Never say Never…
Is the name of a foundation for limb different families based in the US. It isn’t just a slogan it’s actually a way of life for the children and the volunteers I met at their pirate camp earlier this month.
From the child with no limbs who went sailing, to the volunteer with no arms who happily used his feet to kayak. From the toddler eating pizza and belting out baby shark, to Papa Joe amongst the older volunteers who was running the safety boat. To the sailors with and without limb differences who took children out to one tree island where marooned pirates were waving plastic axes to defend their treasure. To the captain of the pontoon boat who ferried the ‘pirates’ aka the parents around the sail boats to attack their children with water and somehow ended up wetter than the children…nothing was impossible.
Families, with every limb difference you could think of, many with more than one type of difference, Paralympic athletes, iron men, professors, company CEOs, fundraisers, artists – all with one aim in mind – to show these children that anything is possible and that there are no limits.

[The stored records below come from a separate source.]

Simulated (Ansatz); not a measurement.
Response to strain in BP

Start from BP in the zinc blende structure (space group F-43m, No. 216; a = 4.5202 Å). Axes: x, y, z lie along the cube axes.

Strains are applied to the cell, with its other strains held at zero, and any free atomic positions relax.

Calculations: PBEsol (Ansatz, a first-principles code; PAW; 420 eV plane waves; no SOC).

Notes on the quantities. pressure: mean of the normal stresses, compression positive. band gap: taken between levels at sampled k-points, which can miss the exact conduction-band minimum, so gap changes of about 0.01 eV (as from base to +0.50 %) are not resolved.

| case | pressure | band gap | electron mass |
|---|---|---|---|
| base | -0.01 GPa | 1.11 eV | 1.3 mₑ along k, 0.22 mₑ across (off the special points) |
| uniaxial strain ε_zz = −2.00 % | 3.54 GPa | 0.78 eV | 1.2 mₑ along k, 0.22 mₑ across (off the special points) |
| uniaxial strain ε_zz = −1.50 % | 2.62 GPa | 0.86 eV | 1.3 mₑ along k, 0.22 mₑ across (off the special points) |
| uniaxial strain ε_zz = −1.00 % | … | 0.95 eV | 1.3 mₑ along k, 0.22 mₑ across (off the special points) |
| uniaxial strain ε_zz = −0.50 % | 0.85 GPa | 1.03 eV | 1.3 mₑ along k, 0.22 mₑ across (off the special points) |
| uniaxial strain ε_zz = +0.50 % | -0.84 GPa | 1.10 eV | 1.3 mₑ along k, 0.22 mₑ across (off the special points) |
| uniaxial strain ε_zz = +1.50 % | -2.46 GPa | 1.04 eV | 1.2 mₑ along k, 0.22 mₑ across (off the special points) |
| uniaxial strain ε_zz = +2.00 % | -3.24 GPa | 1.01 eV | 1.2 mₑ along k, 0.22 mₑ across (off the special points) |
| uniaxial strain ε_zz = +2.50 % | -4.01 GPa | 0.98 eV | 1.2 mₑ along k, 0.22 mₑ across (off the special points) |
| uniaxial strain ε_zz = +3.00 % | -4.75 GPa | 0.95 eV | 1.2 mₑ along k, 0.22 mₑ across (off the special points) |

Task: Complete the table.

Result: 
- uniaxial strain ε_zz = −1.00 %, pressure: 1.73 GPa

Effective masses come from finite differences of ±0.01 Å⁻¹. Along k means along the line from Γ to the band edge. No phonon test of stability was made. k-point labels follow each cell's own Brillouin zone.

I’m used to being around limb different children and thought I’d be ok. I was until Friday morning when I ‘lost it’ listening to Sam; the most energetic enthusiastic person you could ever meet, who ran the morning warmups known at camp as ‘Sam Jam time’ The children were standing in a circle dancing, when it came to their turn they would dance in the middle. It was completely optional and their choice to join the circle but when it came to his turn one young man froze and said he couldn’t do it. I watched Sam, who was completely at ease, talk to the boy. He didn’t say he had to do it, he didn’t say he was ok to drop out and not do it. He said ‘hold my hand and I’ll do it with you, you aren’t on your own and you have nothing to fear’ He did it – the whole circle cheered him on and I’m not ashamed to say I cried.
Families travelled from all over the US, along with our team LimbBo contingent from Barnsley. Tommy stood up and helped Sammi, the founder and CEO of Open Bionics do a presentation about the Hero Arm (I may have cried again just a bit)
LJ loved sailing and created treasure chests, clay necklaces and several mermaid bags. They met friends from previous camps, they sailed, kayaked, were rescued from sailing too close to the pier, they hugged Linda and Michelle like the special adults and members of the family they now are.
LJ is traumatised and will never order ketchup in a restaurant again, but it was a good-natured eruption of sauce bottles, laughter and the award-winning acting performance of a cross chef.
I Learnt so much. You don’t need hands to be a photographer, to drive, to kayak. You don’t need two legs to dance, play volleyball, run, sail, dance. Never say never means just that – if you can’t do ‘it’ yet than we will help you find a way and support you until you can do ‘it’. It’s up to you then to mentor the next generation and show them what they are capable of. I watched, I took mental snapshots ( as well as a couple of thousand of photographs) to help us improve LimbBo. As charities we were forging links and working out how we can be stronger together.
The highlight of the camp is the Saturday evening pirate party. There are no words to describe the range of emotions- these children (and adults) know how to party! The costumes are elaborate, the dance moves are expressions of joy. The ceremony where blades are presented reveals every emotion from disbelief, joy, gratitude, pride – there were tears, there was laughter there were memories being made.
As someone who knows how much hard work and planning goes into events like this, I applaud you all. Never Say Never is the belief instilled in these children, they know they have support and that they are loved. I may sleep for a week, but the memories are priceless.